Posted on September 11, 2025
Beyond the symbols: Natural language processing as an adaptive problem
Prof Vukosi Marivate, Chairholder of the Absa-UP Chair of Data Science at the University of Pretoria (UP) and Professor of Computer Science in the Faculty of Engineering, Built Environment and Information Technology, delivered his inaugural address on 26 August 2024. The title of his presentation was “Beyond the symbols: Natural language processing as an adaptive problem”.
Prof Marivate has worked on projects related to science, energy, public safety and utilities. He is a co-founder of Lelapa AI, an African start-up focused on AI for Africans by Africans, and leads the African Institute for Data Science and Artificial Intelligence (AfriDSAI), a transdisciplinary research institute hosted at UP. He specialises in developing machine learning (ML) and artificial intelligence (AI) methods to extract insights from data, with a particular focus on the intersection of ML/AI and natural language processing (NLP). His research is dedicated to improving the methods, tools and availability of data for local or low-resourced languages. As the leader of the Data Science for Social Impact Research Group in the Department of Computer Science, he uses data science to solve social challenges.

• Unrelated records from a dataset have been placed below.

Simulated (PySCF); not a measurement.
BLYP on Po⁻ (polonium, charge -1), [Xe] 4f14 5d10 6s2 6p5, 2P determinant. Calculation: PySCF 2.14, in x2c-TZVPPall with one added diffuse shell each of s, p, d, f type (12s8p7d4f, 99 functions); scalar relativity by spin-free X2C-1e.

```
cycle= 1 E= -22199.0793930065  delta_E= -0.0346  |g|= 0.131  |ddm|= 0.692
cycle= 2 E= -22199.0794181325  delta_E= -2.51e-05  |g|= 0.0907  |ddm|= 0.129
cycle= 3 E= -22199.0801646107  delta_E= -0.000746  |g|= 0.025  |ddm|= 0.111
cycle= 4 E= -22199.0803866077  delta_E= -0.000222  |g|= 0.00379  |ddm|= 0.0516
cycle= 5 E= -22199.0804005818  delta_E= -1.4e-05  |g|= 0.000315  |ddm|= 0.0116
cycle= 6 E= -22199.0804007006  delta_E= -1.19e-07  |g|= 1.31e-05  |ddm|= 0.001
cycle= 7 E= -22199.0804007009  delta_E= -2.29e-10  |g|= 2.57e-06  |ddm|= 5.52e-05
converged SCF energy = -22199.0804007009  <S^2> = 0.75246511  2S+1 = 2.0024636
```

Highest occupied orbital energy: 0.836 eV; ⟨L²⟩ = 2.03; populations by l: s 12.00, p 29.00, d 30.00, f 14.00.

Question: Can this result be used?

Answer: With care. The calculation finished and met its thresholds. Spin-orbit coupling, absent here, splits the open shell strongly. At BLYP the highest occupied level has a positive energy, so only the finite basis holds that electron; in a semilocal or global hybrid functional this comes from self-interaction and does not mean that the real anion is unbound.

His global recognition is exemplified by his recent receipt of a $1-million (R18-million) donation from Google to boost African-led AI research. It will directly support catalytic activities at AfriDSAI, including fellowships for masters’ and doctoral students, and postdoctoral researchers conducting research in priority sectors such as health care, NLP and climate resilience, and the promotion of ethical and inclusive AI practices across the continent.
Since 2015, he has worked to address the limitations of NLP for African and other low-resourced languages. He explains that, despite the global growth of AI, most NLP systems remain rooted in data-rich languages, excluding linguistic and cultural contexts around the world. “This disconnect is not only technical, but also historical.” African languages have long been under-represented in digital infrastructure, resulting in systemic gaps in research, resources and applications.
In his address, he reflected on his research journey, which includes developing techniques for dealing with data scarcity, improving models to adapt rather than dominate, and working to expand available datasets through collaborative data creation. In many African countries, historically local languages are looked down upon as a consequence of colonialism. As a result, one of the largest gaps in the availability of data is in language. In comparison to the percentage share of internet content in English, which stands at 53%, local African languages have a share of only 0.02%. He says that the challenges faced by low-resourced languages are analogous to a high-interest credit card: “The more we wait to resolve the challenges, the more expensive it becomes to pay off the debt.”
He has found that global AI/NLP trends are inclined to overlook African contexts. Yet, language is a critical entry point to equity and relevance in technology. He believes that, by working with what we have, increasing and protecting our data, assembling armies and redefining our science, the mountain can be moved with collective involvement. This forms part of the research focus of the Data Science for Social Impact Research Group. Here researchers engage in multidisciplinary research, establish resources to develop language models, develop AI policies and engage in partnerships with industry.
With an understanding of the state of our languages, the first step is to “work with what we have”. Research aimed at augmenting data has included the improvement of short text classification through global augmentation methods, tackling Afro-centric code-mixed data scarcity, examining the impact of speaker diversity, sentence distribution and augmentative strategies on automatic speech recognition performance and implications for future data collection in low-resourced settings, and investigating the efficacy of large language models in reflective assessment methods through chain of thought prompting.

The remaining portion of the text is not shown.